Close
HDD mirror of site
Just trying to judge interest.

If I make available a full image dump and some sort of method to view the site locally would anyone be interested?

Something like price of 2tb hd, shipping, and optional tip money for my time?
And...

  • More donating 'cause HDD price for this year.
  • Which P2P host/method will be use for locally work?
  • Sounds interesting. (again... ( ̄□ ̄;))
I get criticized for doing anything huh

I'll provide a rsync endpoint that'll let you keep your local mirror in sync.
I'd only be seriously interested if you solve some of issues with maintaining and updating such a large collection of images.

At the bare minimum you'd need to offer an automated way to keep tags (or potentially all actions in History) up-to-date, as well as a simple method to sync new images uploaded to yande.re onto this 2TB hdd, all while maintaining tag search functionality and navigation of all the images and pools.

Edit: I see you mention rsync, so you're thinking of this being literally a local copy of the site?

If it was only a static dump which couldn't be updated, I'd only be mildly interested.

Something else which comes to mind as an interesting prospect, would be combining this idea with a service like like Bitcasa. Only $10/month (free in Beta) for unlimited cloud storage and bandwidth on the Amazon AWS Cloud, with the ability to mount and share folders on Windows & MacOS (*nix support planned) and full file-system integration. That could be a thinking-outside-the-box way to cut down on the bandwidth required to keep such a full image dump updated in real-time. Though when you consider the cost for each user to subscribe, it's probably not practical unless someone was already using Bitcasa for other purposes.
I was thinking of making https://yande.re/forum/show/13838 work with the offline copy and some sort of push button functionality to get the images rsynced.

The downside is that rsync is rather io intensive and wont scale at all...

The even bigger long term is getting some sort of decentralized p2p cdn or some sort, there was some brainstorming in the irc channel today about it, but there's no real software available that can be used and adapted.

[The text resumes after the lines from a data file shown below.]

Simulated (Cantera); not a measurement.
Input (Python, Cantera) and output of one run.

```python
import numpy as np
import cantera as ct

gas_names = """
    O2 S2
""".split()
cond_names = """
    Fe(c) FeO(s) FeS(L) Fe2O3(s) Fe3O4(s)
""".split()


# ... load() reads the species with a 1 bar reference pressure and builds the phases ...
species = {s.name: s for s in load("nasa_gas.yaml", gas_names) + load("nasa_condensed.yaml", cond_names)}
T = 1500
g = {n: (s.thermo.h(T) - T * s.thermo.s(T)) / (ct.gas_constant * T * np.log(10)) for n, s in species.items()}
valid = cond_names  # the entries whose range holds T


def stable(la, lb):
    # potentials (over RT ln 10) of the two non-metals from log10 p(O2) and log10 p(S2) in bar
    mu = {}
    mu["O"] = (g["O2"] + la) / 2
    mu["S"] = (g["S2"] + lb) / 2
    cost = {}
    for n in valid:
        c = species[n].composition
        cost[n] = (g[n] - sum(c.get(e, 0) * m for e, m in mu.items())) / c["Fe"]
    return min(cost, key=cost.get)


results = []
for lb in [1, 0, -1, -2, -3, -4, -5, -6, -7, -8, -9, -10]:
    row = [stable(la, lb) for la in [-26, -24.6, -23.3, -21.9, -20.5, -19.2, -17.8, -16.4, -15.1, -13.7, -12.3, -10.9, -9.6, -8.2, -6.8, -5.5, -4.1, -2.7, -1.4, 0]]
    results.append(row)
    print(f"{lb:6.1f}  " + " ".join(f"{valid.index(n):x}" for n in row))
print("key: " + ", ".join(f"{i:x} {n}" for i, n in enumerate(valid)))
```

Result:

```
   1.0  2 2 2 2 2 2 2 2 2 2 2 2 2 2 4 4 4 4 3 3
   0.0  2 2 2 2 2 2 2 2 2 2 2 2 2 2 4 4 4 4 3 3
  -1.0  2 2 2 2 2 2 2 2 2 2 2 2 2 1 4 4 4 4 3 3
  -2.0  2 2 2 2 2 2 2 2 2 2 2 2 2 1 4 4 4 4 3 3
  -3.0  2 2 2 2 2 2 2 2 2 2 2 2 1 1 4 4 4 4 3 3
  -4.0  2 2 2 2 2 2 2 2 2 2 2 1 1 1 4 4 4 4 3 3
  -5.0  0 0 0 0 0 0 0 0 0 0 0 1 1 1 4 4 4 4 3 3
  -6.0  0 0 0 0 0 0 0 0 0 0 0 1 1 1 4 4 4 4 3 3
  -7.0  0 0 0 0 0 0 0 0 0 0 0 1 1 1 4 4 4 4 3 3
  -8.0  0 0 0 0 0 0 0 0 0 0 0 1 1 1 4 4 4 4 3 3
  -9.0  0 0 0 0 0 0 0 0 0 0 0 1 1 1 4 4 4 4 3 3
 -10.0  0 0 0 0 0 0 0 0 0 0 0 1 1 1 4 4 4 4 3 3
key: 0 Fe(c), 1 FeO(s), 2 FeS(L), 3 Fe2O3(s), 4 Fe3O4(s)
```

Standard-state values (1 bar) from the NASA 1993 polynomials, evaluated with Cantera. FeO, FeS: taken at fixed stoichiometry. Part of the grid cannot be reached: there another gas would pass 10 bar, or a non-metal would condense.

edit, there's something called hentaiathome that could be used for distribution however only the client is provided with no server code to reference to
If only you offered to do this back in 2011 before the floods... I'm interested, but somewhat hesitant, since doing it now would really cut into money which would otherwise go to you.

It may be worth it to take your time sorting out the updating side of things, until you are able to pick-up a bunch of reliable low-power HDDs, like the 2TB Hitachi 5K3000, on sale for like $70 each at Fry's and/or Amazon.com, like they used to do on occasion pre-flood. Today with 2TB HDDs still asking a post-flood premium of ~$140, we've yet to reach a point where buying storage on a whim is practical again.

At this point I'd almost be more inclined to just ship you a HDD drive I already own... How big did you say the site was currently?
Hmmm...

May be adopting the H@home coding firstly should kill some time long enough before we can get a lower price HDD or longer than that if we weren't lucky enough.

BTW, soon or later this work should be developed and everyone will be impacted.

(For Cloud Sage..........)
admin2 said:
I was thinking of making https://yande.re/forum/show/13838 work with the offline copy and some sort of push button functionality to get the images rsynced.

The downside is that rsync is rather io intensive and wont scale at all...

The even bigger long term is getting some sort of decentralized p2p cdn or some sort, there was some brainstorming in the irc channel today about it, but there's no real software available that can be used and adapted.

edit, there's something called hentaiathome that could be used for distribution however only the client is provided with no server code to reference to
Someone tried to reverse engineer it back in the days. Will try to poke him about it to see if he managed it.

It's really what you are looking for but without the server is quite useless.
Shuugo said:
...but without the server is quite useless.
The server (or just... one server) is the important sector for updating work. (at least, in the first step for clouding work)

Still not counted in b/w or another physical data transferring work...
admin2 said:
Something like price of 2tb hd, shipping, and optional tip money for my time?
Are you mad? Imagine what customs will do when it's intercepted.
Radioactive said:
Are you mad? Imagine what customs will do when it's intercepted.
Option A: Require a hard drives supporting Bulk Data Encryption for any international shipments? That goes back to how big the site is currently. Before the floods, Hitachi's 750GB 2.5" drive supporting BDE used to be somewhat reasonably priced. All the 3.5" higher capacity drives supporting BDE from various companies were always nearline/enterprise storage stuff and very pricy.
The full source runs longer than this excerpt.